When Charo Uceda was a little girl growing up in Arequipa, Peru, she made her three older siblings sit while she pretended to be an English teacher named Ms. O'Brien. She used the back of her bedroom door as a blackboard.
“I still don't know where I got the name from,” says Uceda (M.A. ’08), laughing. “Probably TV, because we used to watch American shows.”
A talented singer, Uceda participated during her teens in musical groups, even recording a Christian song that has remained very popular in the Peruvian Mormon Church. She also made TV appearances and sang the debut performances of original songs for a well-known Peruvian composer. Much later, in the 1990s she got involved in several successful business ventures, including parking garages, a print shop and laundromats in New York City.

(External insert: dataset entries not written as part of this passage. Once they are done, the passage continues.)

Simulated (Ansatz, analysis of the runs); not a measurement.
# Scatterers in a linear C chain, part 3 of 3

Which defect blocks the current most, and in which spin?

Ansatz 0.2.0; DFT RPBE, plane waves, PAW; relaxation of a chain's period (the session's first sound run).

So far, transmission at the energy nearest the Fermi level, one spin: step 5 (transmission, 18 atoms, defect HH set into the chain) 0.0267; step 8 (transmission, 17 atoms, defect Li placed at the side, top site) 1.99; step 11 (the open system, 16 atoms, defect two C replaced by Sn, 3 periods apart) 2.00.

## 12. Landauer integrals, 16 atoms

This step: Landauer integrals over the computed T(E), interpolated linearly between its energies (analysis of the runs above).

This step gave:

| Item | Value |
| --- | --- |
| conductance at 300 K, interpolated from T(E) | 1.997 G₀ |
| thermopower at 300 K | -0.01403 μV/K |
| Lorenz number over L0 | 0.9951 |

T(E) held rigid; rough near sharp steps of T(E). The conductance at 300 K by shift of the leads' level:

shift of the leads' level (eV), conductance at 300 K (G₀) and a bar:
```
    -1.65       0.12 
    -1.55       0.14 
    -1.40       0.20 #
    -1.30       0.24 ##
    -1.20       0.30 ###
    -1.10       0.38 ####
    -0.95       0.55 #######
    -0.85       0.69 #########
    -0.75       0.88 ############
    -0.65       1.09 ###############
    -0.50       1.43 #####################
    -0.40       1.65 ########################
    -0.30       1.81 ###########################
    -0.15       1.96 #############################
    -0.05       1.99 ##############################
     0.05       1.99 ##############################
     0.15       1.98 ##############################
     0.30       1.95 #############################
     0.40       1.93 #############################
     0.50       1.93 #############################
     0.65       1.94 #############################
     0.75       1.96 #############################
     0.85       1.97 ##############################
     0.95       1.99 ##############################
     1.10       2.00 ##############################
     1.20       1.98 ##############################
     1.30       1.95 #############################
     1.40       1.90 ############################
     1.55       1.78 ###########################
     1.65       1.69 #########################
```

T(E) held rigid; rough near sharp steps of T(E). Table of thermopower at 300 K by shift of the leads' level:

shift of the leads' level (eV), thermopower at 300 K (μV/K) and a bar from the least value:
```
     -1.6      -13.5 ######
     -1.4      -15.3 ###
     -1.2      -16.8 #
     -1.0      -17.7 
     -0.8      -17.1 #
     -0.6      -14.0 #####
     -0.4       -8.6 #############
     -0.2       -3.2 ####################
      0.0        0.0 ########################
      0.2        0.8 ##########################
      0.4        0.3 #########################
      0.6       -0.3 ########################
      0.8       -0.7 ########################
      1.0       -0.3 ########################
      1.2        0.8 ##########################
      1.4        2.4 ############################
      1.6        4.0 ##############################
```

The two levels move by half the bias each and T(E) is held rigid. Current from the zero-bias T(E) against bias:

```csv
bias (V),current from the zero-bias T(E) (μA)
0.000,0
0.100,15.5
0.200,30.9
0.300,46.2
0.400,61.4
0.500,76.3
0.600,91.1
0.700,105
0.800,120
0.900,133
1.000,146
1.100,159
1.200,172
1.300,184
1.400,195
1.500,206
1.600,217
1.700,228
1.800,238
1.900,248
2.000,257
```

Still, Uceda always continued to channel Ms. O'Brien. In 1988, not long after bringing her immediate family to the States, she, her father Juan J. Uceda and sister, Doris, founded Uceda English Institute, an accredited organization that teaches English as a Second Language (ESL). The company, which serves students from all over the world, now encompasses more than 25 locations, including campuses in New York, New Jersey, Florida and Nevada.
In 1989, Uceda launched a series of ESL textbooks that were used by the Uceda Institutes, followed by Charo Uceda English at Home, millions of copies of which are in circulation.
“I've realized that the main focus of someone’s character is the degree to which your convictions shape your actions and how much you are prepared to love others whom you don't know. And that is because Susan Fuhrman has opened my heart.”
—Charo Uceda (M.A.'08)
Uceda could easily have coasted on those impressive accomplishments. Instead in 2006, convinced that “education was my passion” and eager to enhance her schools, texts and research, she enrolled in TC’s Applied Linguistics master's degree program. She followed that degree with another master's, in Educational Technologies, from Harvard and eventually sold her stake in all other businesses to remain focused in education.
Things were moving in the right direction, but Uceda says the real turning point came in the restroom of New York City's Carlyle Hotel, on the day she graduated from TC.
“My Dad and I had gone to the Carlyle for a celebratory drink, right after the Convocation ceremony, while I was still wearing proudly, my robe, like a kid,” she recalls. In the restroom she got into conversation with a woman in a striking maroon hat, a beautiful dress and pearls, who seem to know at once that Charo had graduated from TC.
“She asked me what I planned to do, and I said, ‘Something good, but I don't yet know what.’ And she said, ‘Well, give me your information and I will see what I can do.’”
Some months went by, and then one day Uceda got an invitation to a TC gathering in Manhattan. Arriving in the lobby and stepping into the elevator, she found herself facing the woman in the maroon hat. A moment later, in the host’s apartment, she was shaking hands with TC President Susan Fuhrman, who said, “I know you – you’re Charo Uceda, the one with the schools all over the place.” And the woman in the maroon hat, who turned to be alumna Phyllis Kossoff, a leading TC donor and a member of the Fuhrman's President's Advisory Council (PAC), said, “Well – I told you I'd see what I could do, and here you are.”
At Fuhrman's invitation, Uceda, too, joined, PAC. The experience has been a revelation – particularly connecting with Fuhrman herself, who she says has inspired her to put her own mark on the College. Uceda has since created a named scholarship and donated to the Susan H. Fuhrman Scholarship Fund.
“I've realized that the main focus of someone’s character is the degree to which your convictions shape your actions and how much you are prepared to love others whom you don't know,” she says. “And that is because Susan Fuhrman has opened my heart. As I told her at Academic Festival, people talk about her leadership of TC, but she also has been an active agent in mentoring so many people who have gone on to touch thousands and even millions of lives. And I wanted to represent all those voices in thanking her.”
Now Uceda has created The Charo Uceda Women's Empowerment Lecture Series to advance the conversation about issues affecting women in the areas of educational policy, nutrition and psychology. The goal of the series is “to raise awareness, provide possible solutions to women's challenges and inspire actions from students, alumni and faculty” by bringing national and international speakers to TC who will “share their experiences about topics that promote and celebrate women's achievement over diversity and overall empowerment.”
In a sense, Uceda has come full circle to Ms. O'Brien and that make-believe blackboard of long ago. As she puts it, Teachers College “isn’t just a place to study and get your degree. It is also a place of powerful human stories, which are what people react to most of all. Each of us has a story, and hopefully mine will inspire others to pursue their dreams.”